Since the precise parts of the approximate adders can be realized in the same manner, the following discussion would deal with the imprecise parts of approximate adders shown in Figure 1b–h and Figure 2a–f, which correspond to LOA, LOAWA, APPROX5, HEAA, M-HEAA, OLOCA, HOERAA, SETA, LZTA, LDCA, HOAANED, HERLOA and M-HERLOA. The approximate adders presented in [24,26] were called LOAWA and HEAA in [30], and we retain the same acronyms here for referencing. Further, the approximate adder constructed using an approximate full adder (AMA5) in [25] was called APPROX5 in [30] and we use the same acronym here for referencing. In the following discussions, OR refers to logical OR, AND (NAND) refers to logical AND (NAND), and XOR (XNOR) refers to logical XOR (XNOR) performed between Boolean literals.
Figure 1b shows LOA [23]. In the imprecise part of LOA, XP–1 up to X0 are bitwise OR-ed with YP–1 up to Y0, respectively, to produce the corresponding sum bits SUMP–1 up to SUM0. XP–1 and YP–1 are AND-ed to provide the carry input to the precise part.

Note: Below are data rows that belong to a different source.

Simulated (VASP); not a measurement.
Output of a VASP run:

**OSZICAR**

Figure 1c shows LOAWA [24]. The logic corresponding to sum bits SUMP–1 up to SUM0 are the same for LOAWA as LOA. However, unlike LOA, there is no carry input provided from the imprecise part to the precise part in LOAWA.
In the case of APPROX5 [25], shown in Figure 1d, YP–1 up to Y0 are forwarded as the corresponding sum bits SUMP–1 up to SUM0 using buffers, and XP–2 up to X0 are discarded. XP–1 is given as the carry input to the precise part.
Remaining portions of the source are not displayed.